- Coyne and her little frog legs.
This is part of a series of stories about Katelyn Coyne's foray into the realm of commuter bicycling.
"It's not easy being green." The old adage from Kermit T. Frog seems ever relevant these days. Devoting oneself to sustainable living takes careful planning and execution. It adds time to your already hectic day, to the point where it seems better to just not try.
But the recent re-launch of Indiana Living Green, and the magazine's "no-waste" party at City Market last Saturday got me thinking: How difficult is it, really? One of my favorite new series on ILG is Jim Poyser's "Doom & Bloom." In one article, this consummate commuter cyclist writes about his experience coasting through Indy by bike, drawing attention to motorists whose mode of transportation flies in the face of his own efforts.
"Every day," he writes, "I wait at a major intersection - Meridian Street - and count the number of cars heading downtown, going to work. The other day I counted 14 cars with a single occupant, before a car with a passenger went by. On average, 90% of cars have one occupant."
Relative to Mr. Poyser, I'm an infant when it comes to cycling. He can step up to preach because he practices green living in some way every day. Despite my best efforts during the past month, I haven't been able to wean myself off of the juicy teet we call oil dependence. My dirty little secret: I've still been driving. What's worse, I've been driving to places which I could easily bike. But the thought of how easy it is to cut my carbon emissions in half simply by offering a ride to a friend stuck with me.
So I decided, this week, to make living green an active priority. If I was traveling alone, it would be by bike.
Like a kind of magic, the city of Indianapolis opened up for me. I biked to get my taxes done. I biked the Canal to my part-time job at the Eiteljorg. I biked to the grocery, to the bank, to rehearsal. I biked to Flying Cupcake, to City Market, to the Pita Pit. I even biked up to National Moto in SoBro.
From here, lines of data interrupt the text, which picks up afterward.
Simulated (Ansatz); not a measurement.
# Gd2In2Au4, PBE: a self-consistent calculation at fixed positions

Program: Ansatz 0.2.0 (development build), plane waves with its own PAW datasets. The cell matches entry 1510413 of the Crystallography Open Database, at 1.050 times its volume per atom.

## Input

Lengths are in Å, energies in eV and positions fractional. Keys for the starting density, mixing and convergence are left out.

I found a sense of empowerment in the thought that the power to get from "A" to "B" exists within me. It hit me when I was pulling around the corner of 11th and Emerson to visit a friend on the Eastside. My memory placed the image of his house in my muscles, but my memory had me sitting in a car. For an instant, my body's reality of being upright on a bike clashed with my muscle memory. And I felt elation, accomplishment... transcendence even.
But how long does that power last?
After a day of riding downtown, taking pictures for a one of my other jobs, I was beat. My poor little frog legs had given out as I cycled up College on my way home for a pre-rehearsal snack. I still had to make it to all the way to the Indianapolis Museum of Art, after rehearsal was moved from East 10th Street to the museum. My knees buckled as I dragged my bike up three flights of stairs, and collapsed in the middle of the kitchen floor. No way could I make the trek north and then south again after dark.
I reluctantly got in my car... alone. To make matters worse, I found out when I arrived that I could have carpooled with a fellow cast member. If only I had the forethought.
In the end, I was defeated by my own lack of planning and my own lack of stamina. Both of which take time to increase. But one defeat doesn't make me a failure. As Winston Churchill said, "True success is going from failure to failure without loss of enthusiasm." I find it applicable for all of us, who - with the best intentions - fail at living green. As long as I get on my bike the next day to ride, I'm still doing my part.